Last night in the Dianne and Tad Taube Atrium Theatre, Earplay continued its 34th season, entitled Desire and Idea, with the second of its three programs, entitled Sound and Shadow. Conductor Mary Chun was able to take the night off, since none of the selections required more than four performers. All six pieces on the program were being given a premiere performance of one sort or another.
Under the circumstances, it was inevitable that the results of this programming would be mixed. Most satisfying was probably Taiwanese composer Yu-Hsin Chang’s “Frozen Sparkles,” a world premiere performance of a composition written on an Earplay commission. While neither the title nor the composer’s notes for the program book conveyed very much, the relatively brief composition was sustained by a thoroughly engaging flow of eccentric rhythmic patterns, sustained through the reverberant qualities of lower-register instruments: bass clarinet (played by Peter Josheff) and viola (Ellen Ruth Rose). The composer was apparently inspired by a particular approach to meditation, but this was imaginative writing that did not require any background knowledge for deep appreciation.

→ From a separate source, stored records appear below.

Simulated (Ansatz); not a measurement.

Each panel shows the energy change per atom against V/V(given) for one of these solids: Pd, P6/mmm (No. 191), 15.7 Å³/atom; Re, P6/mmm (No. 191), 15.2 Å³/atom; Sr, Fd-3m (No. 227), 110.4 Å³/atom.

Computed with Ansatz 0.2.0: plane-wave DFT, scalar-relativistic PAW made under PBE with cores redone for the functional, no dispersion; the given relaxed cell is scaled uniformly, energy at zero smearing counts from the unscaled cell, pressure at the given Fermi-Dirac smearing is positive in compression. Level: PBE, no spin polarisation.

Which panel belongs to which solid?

Sadly, this one composition pretty much towered over all of the other offerings on the program. Most disappointing was probably the performance of the winner of the 2018 Earplay Donald Aird Composers Competition. The composer was A. J. McCaffrey, and his winning entry was entitled “Here Come the Waterworks.” This piece also saw Rose on viola, this time accompanied at the piano by Brenda Tom.
The composer’s notes for the program book stated, “I was not interested in depicting a traumatic or tragic event, but rather the rituals and gestures that we enact in order to go through stressful or difficult emotions.” To paraphrase a remark that Igor Stravinsky once made on television, we could do with the composer declining to tell us more in favor of having the musicians play us more. Sadly, what was played seemed to have as little of substance to say as the composer did.
My first composition teacher, sadly now deceased, used to emphasize two cardinal sins in the efforts of his students. One was called “slimy chromaticism.” The other involved moving around with little sense of direction, a practice that he liked to call “noodling.” In “Here Come the Waterworks” it was hard to find a phrase that refrained from such noodling, while McCaffrey’s decision to work with microtones resulted in chromatics that were even slimier than my composition teacher would have imagined. These days it is relatively easy to find composers with imaginative approaches to using such microtones, but there was nothing imaginative in McCaffrey’s technique. The same could be said of the 1994 microtonal trio by German composer Carola Bauckholt, being given its United States premiere performance.
Tom also gave a solo performance of another world premiere, “Feel” by Australian composer Claire Jordan. To some extent this recalled the best-forgotten days of Third Stream Jazz, when composers that were well-versed in serial techniques thought it would be hip to jam with some of the more adventurous jazz combos. To paraphrase the joke about monorails, Third Stream was an idea of the future whose time quickly passed; but “Feel” gave the disappointing impression that, armed with new techniques such as minimalism, it was preparing to rise again.
The entire program was framed by two works by the featured composer of the season, Tristan Murail. In the opening selection, the United States premiere of “Les Ruines circulaire” (circular ruins), Murail attempted to establish a self-referential structure around a duo for clarinet (Josheff) and violin (Terrie Baune); but his verbal description emerged as far more engaging than the music he was describing. At the other end of the program, “Garrigue” came closest to conveying a sense of jamming with its quartet of bass flute (Tod Brody), viola (Julie Michael), cello (Thalia Moore), and percussion (Kevin Neuhoff). Whether the music had anything to do with the Mediterranean plant life described in the program book (with one very amusing misspelling about “flagrant plants”) was left as an exercise for the listener; but the overall effect was a bit lame in the wake of Chin’s stimulating rhythms from the preceding work on the program.